To all the questions surrounding Commissioner Amanda Fritz's bid to revive publicly financed elections in Portland, you can add one more: Is it illegal?

According to Portland Auditor Mary Hull Caballero, the answer is yes—at least as the policy is written now.

As Portland City Council prepares to take up Fritz's "Open and Accountable Elections" proposal for the first time next Thursday, Hull Caballero says the commissioner is running afoul of the city's charter by dumping the complex administration of the program on the auditor's office against her will.

"This is a city commissioner, over my objection, forcing something onto this office," Hull Caballero told the Mercury on Thursday. "To me it seems to be unprecedented. I don't know of another case where that has occurred."
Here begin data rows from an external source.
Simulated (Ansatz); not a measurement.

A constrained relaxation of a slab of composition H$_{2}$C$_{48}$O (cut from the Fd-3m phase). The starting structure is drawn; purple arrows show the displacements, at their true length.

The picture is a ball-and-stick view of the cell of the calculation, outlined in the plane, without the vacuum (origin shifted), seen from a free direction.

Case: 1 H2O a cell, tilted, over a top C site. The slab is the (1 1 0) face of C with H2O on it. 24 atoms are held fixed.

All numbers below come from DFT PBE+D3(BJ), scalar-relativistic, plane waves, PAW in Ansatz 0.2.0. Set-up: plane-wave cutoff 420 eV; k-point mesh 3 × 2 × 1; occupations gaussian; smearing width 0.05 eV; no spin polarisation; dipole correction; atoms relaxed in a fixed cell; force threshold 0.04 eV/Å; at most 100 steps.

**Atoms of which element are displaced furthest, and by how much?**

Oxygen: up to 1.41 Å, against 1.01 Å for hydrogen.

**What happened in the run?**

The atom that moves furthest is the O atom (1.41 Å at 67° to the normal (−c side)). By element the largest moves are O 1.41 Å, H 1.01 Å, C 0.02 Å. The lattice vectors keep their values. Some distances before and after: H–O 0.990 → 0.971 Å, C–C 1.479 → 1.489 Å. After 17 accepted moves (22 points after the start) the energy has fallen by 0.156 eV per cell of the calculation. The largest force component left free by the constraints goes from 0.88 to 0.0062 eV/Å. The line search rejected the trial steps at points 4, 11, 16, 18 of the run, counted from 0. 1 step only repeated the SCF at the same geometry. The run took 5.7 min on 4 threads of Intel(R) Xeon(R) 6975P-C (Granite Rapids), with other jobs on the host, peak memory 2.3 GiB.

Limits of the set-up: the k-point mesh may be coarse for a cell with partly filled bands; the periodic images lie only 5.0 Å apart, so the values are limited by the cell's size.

Hull Caballero's concerns are rooted in a new chapter of city code [PDF] Fritz wants her colleagues to pass in coming weeks. Under a scheme Fritz, with help of advocates, cribbed from New York City and elsewhere, candidates for Portland commissioner, mayor, or auditor could leverage small contributions into hundreds of thousands of dollars in taxpayer cash.

The problem? Fritz's proposal saddles the "auditor" with taking the whole thing on. The policy, as written, suggests Hull Caballero's staff would have to create rules for the system, certify candidates, track and distribute public funds, carefully sift through receipts, keep track of important deadlines, investigate misdeeds, levy penalties, and more.

Hull Caballero says she has no problem with Fritz's push for public financing, but she's telegraphed for months that she doesn't want responsibility for the program.

Fritz's office, in turn, says it has no intention of making the auditor run the program. Though it inserted the auditor's office into its policy over repeated objections, Fritz's staff argues the definition of "auditor" under the law is loose enough to include other entities.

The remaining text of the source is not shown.